My accomplishments 2004.August:
- Aug.11: Thought of wonderful new hack to allow me to efficiently
use lynx to do all the cookie management for a Yahoo! Mail spider (automated
browser) so I don't have to "re-invent the wheel" by writing cookie handling
myself from scratch.. Briefly mentionned the idea in
this
article the same evening, see the very last paragraph.
- Aug.12: Wrote two semi-parsers, for YM WebPage showing single message,
and for YM WebPage showing TOC for up to 200 messages, as tools to be used
by my new YM spider.
- Aug.14: Wrote two more semi-parsers, for YM toplevel WebPage just after
logging in, and for YM WebPage listing statistics of all the folders, again
as tools to be used by my new YM spider.
- Aug.14-16: Finally implemented the actual hack for downloading
individual YM WebPages and parsing them locally to produce links for
downloading new WebPages, using all those various semi-parsers I'd written
in previous days. This
article describes this new hack for spiders with cookies.
- Aug.24-27: Upgraded my hellos.html
to go beyond just "Hello World!" to include some dynamic content that
static methods such as HTML can't accomplish.

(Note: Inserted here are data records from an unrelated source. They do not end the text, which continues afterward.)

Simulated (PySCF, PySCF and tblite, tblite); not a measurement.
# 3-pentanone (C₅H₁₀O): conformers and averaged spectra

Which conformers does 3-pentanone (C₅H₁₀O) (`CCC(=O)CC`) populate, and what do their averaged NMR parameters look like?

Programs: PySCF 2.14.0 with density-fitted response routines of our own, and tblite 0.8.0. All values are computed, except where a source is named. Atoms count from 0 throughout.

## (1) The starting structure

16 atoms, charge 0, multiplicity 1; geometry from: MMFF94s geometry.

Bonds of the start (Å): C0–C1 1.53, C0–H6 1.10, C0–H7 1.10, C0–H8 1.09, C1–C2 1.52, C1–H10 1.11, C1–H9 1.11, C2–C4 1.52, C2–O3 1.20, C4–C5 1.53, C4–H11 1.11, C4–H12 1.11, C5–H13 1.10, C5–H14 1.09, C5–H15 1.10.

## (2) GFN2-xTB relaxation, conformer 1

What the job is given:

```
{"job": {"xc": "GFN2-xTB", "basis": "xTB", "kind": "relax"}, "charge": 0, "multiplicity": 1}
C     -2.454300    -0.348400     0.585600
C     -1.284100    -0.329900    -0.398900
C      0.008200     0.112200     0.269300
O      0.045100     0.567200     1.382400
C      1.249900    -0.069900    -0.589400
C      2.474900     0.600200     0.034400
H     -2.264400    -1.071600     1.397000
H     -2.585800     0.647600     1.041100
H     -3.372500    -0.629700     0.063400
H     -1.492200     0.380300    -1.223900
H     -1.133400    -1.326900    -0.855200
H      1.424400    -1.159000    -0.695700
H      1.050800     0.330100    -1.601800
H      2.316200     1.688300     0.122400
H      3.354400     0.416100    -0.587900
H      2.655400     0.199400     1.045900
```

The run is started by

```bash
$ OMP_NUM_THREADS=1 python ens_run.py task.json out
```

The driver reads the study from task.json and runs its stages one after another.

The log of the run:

- Late August sometime: Wrote a script for re-testing all the
spam-complaint addresses I've collected in recent years, discovered about one
out of six are no longer valid, deleted all that obsolete data from my CTW
(Complain To Whom) database. Decided that made my database rather incomlete,
so next I wrote info-collector (gleaner) for WHOIS records,
specifically to collect the many different ways the WHOIS-record authors
express the concept of complaining about spam or abuse at such-and-such
e-mail address. Used it to try to collect CTW data for all the IP numbers
that sent me spam in recent years for which I no longer had any CTW data
(because of the purge done just before). In
this
article I described the algorithm, including a detailed
list of all the different ways the WHOIS-record authors expressed spam
or abuse to flag the complaint address which my new algorithm now
collected.